Recently developed is a method known as the integrated definition (IDEF) method. In fact, IDEF extends beyond functionality and now encompasses a range of capability descriptions for a system. Integrated definition zero (IDEF0) is the primary technique for representing system functionality. The basic construct is the functional entity, represented by a rectangle, as shown in Figure 8.3. Strict rules exist for identifying interfaces to and from a function. Sometimes, detail is included within the box, such as the listing of multiple functions performed by the entity; other times, the inside of the rectangle is left blank. Inputs always enter from the left; outputs exit to the right. Controls (separated from inputs) enter the function from the top, and mechanisms (or implementation) enter from the bottom.

One of the simplest diagramming techniques is the functional block diagram (FBD). This technique is similar to FFBDs, but without the flow structure, and IDEF0, but without the diagramming rules. Basically, each function is represented by a rectangle. Interfaces between functions are identified by directional arrows and are labeled to represent what is being passed between the functions. When a function interfaces with an external entity, the entity is represented in some fashion (e.g., rectangle and circle) and an interface arrow is provided.
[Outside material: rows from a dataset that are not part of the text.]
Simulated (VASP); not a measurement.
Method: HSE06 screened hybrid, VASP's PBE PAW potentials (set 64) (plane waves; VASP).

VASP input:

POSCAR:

Recall from Chapter 7 the example of the coffeemaker. Eleven functions were identified; they are relisted here:

Input Functions

• Accept user command (on/off)
• Receive coffee materials
• Distribute electricity
• Distribute weight

Transformative Functions

• Heat water
• Mix hot water with coffee grinds
• Filter out coffee grinds
• Warm brewed coffee

Output Functions

• Provide status
• Facilitate removal of materials
• Dissipate heat

Figure 8.4 represents an FBD using the 11 functions. Three external entities were also identified: the user, a power source (assumed to be an electrical outlet), and the environment. Notice that within the functions list, and the diagram, maintenance is not considered. This is due to the nature of household appliances in general, and coffeemakers in particular. They are not designed to be maintained. They are “expendable” or “throwaway.”

Since it is difficult to avoid crossing lines, several mechanisms exist to distinguish between separate interface arrows. Color is probably the most prevalent. But other methods, such as dashed lines, are used as well. In the case of power, we have simply listed the functions that require power (e.g., “F5”). We have tried to be rather thorough in this example to help the reader think through the process of identifying functions and developing a functional structure for the system. Simplifying this diagram would not be difficult since we could omit several functions at this stage, as long as we did not forget about them later on. For example, function 10, “facilitate removal of materials,” could be omitted at this stage, as long as the ultimate design does indeed allow the user to easily remove materials. Notice as well that we can categorize the functions into those handling the five basic elements:

This is not a “clean” categorization, since some functions input one type of element and convert it into another type. For example, function 2, “accept user commands,” inputs a datum and converts it to signals. Subjective judgment is necessary.

Simulation

The analysis of the behavior of systems that have dynamic modes of response to events occurring in their environment often requires the construction of computer-driven models that simulate such behavior. The analysis of the motion of an aircraft, or for that matter of any vehicle, requires the use of a simulation that embodies its kinematic characteristics.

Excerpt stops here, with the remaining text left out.